New multifamily construction rose in March on a monthly and yearly basis, according to HUD and the U.S. Census Bureau's latest residential construction report released Wednesday.
The seasonally adjusted March rate for construction of units in buildings with five units or more was 446,000, representing a 13.5% year over year increase and a 9.6% uptick from the previous month, per the report. Single-family housing starts in March were at a rate of 1 million, which is 9.7% above the revised February figure and up 8.9% YOY.
Overall, privately owned housing starts in March were at a seasonally adjusted annual rate of 1.5 million, which is 10.8% above both the revised February estimate and the March 2025 rate. The Northeast region showed the greatest strength in overall new residential construction, rising 18.9% from last year, followed by the South with a 14.1% increase.
HUD and the Census Bureau also released initial estimates for February in the report. The rate for starts for buildings with five or more units stood at 407,000, down 14.9% from January. Overall, new housing construction was at a seasonally adjusted annual rate of 1.36 million in February, down 3% from the previous month.
Mixed signals
Broad affordability challenges continue to impact many households, National Apartment Association Vice President of Research George Ratiu told Multifamily Dive in an email.
“New residential construction in February and March underscored the challenges of the current housing market, where builders are walking a precarious line to meet the need for more affordable supply within the constraints of rising inflation and interest rates,” Ratiu said. “Home builder sentiment has been in the doldrums for a year, as slow foot traffic and sales push almost two-thirds of construction companies to offer sales incentives.”
Multifamily building permits, which signal future construction activity, dropped in March to 427,000, down 23.5% MOM and down 5.3% YOY, according to the release.

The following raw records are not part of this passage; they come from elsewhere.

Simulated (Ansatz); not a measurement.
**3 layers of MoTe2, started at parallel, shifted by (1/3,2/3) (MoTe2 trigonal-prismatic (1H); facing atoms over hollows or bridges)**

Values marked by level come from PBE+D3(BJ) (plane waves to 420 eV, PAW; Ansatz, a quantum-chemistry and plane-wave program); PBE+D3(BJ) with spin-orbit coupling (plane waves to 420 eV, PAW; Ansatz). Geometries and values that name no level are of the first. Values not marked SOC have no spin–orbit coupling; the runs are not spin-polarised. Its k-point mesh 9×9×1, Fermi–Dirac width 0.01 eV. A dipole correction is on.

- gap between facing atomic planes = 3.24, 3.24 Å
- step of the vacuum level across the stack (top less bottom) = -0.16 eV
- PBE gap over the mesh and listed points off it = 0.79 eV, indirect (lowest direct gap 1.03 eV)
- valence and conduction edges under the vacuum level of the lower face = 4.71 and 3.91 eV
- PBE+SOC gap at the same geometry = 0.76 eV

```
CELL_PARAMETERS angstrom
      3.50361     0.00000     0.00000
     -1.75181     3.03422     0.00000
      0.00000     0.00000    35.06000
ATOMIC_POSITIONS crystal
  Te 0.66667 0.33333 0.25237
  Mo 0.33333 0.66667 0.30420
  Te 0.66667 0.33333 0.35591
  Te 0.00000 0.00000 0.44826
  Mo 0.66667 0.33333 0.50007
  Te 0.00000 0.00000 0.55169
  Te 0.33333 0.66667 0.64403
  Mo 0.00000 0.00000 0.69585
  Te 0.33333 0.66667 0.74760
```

Overall housing permits fell too, coming in at a rate of 1.37 million, which is 10.8% below the revised February rate and down 7.4% from the same period last year. The South had the highest drop in overall residential permits, down 14% YOY.
Multifamily project completions stood at a seasonally adjusted rate of 452,000 in March. That’s up 10.2% from February but down 9.1% from last year, per the release.
Overall residential completions were at a seasonally adjusted annual rate of 1.37 million, essentially flat from February but down 12.8% YOY. Those overall completions rose 75.9% YOY in the Northeast, but fell in all other regions.